• Prep Time: 10 min
  • Cooking Time: 60 min
  • Serves: 6

Crack Tatoes

  • Recipe Submitted by on

 Ingredients List

  • ½ pound bacon
  • 6 medium white potatoes
  • kosher salt, to taste
  • fresh cracked pepper, to taste
  • 1½ cups shredded cheddar cheese (mozzarella, or a mix of the two, works well too)


Preheat your oven to 425ºF with a rack in the middle position.

Cut the bacon into half inch pieces and fry until crisp. Set the pieces aside on paper towels to drain, do not discard the fat.

Pour 1 to 2 tablespoons of the bacon fat onto a rimmed baking sheet. You want enough to coat the bottom of the sheet, but not so much that it pools.

Cut the potatoes up into roughly ½" cubes. Put on the baking sheet and toss with a spatula to coat with the bacon fat.
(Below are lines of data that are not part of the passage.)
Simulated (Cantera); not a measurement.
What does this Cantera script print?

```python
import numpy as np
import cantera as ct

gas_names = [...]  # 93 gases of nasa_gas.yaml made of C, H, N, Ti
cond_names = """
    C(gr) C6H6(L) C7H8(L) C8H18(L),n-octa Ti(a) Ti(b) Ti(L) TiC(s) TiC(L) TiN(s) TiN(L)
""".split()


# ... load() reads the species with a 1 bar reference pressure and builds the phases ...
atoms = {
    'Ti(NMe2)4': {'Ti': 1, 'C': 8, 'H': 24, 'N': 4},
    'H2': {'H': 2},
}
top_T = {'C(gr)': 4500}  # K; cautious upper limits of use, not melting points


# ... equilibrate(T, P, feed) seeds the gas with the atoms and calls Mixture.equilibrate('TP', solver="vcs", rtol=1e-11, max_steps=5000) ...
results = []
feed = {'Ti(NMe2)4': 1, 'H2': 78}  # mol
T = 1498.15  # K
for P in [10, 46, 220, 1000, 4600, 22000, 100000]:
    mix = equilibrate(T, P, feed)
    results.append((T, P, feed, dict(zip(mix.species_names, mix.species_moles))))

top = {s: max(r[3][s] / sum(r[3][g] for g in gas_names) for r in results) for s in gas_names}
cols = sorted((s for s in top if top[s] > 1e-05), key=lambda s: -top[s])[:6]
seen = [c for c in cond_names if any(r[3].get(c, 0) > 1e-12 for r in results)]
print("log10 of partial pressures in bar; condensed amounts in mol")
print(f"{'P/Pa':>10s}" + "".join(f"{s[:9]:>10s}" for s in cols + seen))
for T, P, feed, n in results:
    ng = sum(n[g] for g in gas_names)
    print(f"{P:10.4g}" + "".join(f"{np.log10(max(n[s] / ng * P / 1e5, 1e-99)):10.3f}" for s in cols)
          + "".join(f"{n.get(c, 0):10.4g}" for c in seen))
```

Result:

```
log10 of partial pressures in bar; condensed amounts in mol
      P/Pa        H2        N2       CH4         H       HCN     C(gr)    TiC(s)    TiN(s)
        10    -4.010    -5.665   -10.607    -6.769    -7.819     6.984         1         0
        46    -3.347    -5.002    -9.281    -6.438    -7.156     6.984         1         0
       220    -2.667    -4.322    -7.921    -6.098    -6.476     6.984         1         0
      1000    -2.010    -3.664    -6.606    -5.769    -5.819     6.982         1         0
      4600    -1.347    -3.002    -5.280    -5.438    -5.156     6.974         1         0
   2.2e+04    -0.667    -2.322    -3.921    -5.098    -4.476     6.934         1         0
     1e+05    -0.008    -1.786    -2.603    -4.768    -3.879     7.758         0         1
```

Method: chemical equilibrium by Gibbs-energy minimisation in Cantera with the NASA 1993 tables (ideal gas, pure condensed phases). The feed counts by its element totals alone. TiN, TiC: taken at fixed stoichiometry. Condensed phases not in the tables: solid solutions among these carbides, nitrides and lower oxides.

Roast the potatoes for 20 minutes, then toss with a spatula, roast for an additional 20 minutes. At this point check them. I usually toss them one more time, then let them go for another 15 minutes, but it all depends on how big the pieces are. They are done when all the sides are browned and crisp looking, but none should look burnt.

Remove the pan from the oven, season with salt and pepper, and top with your shredded cheese and bacon. Set the oven to broil, and place the pan back in just long enough for the cheese to melt and bubble.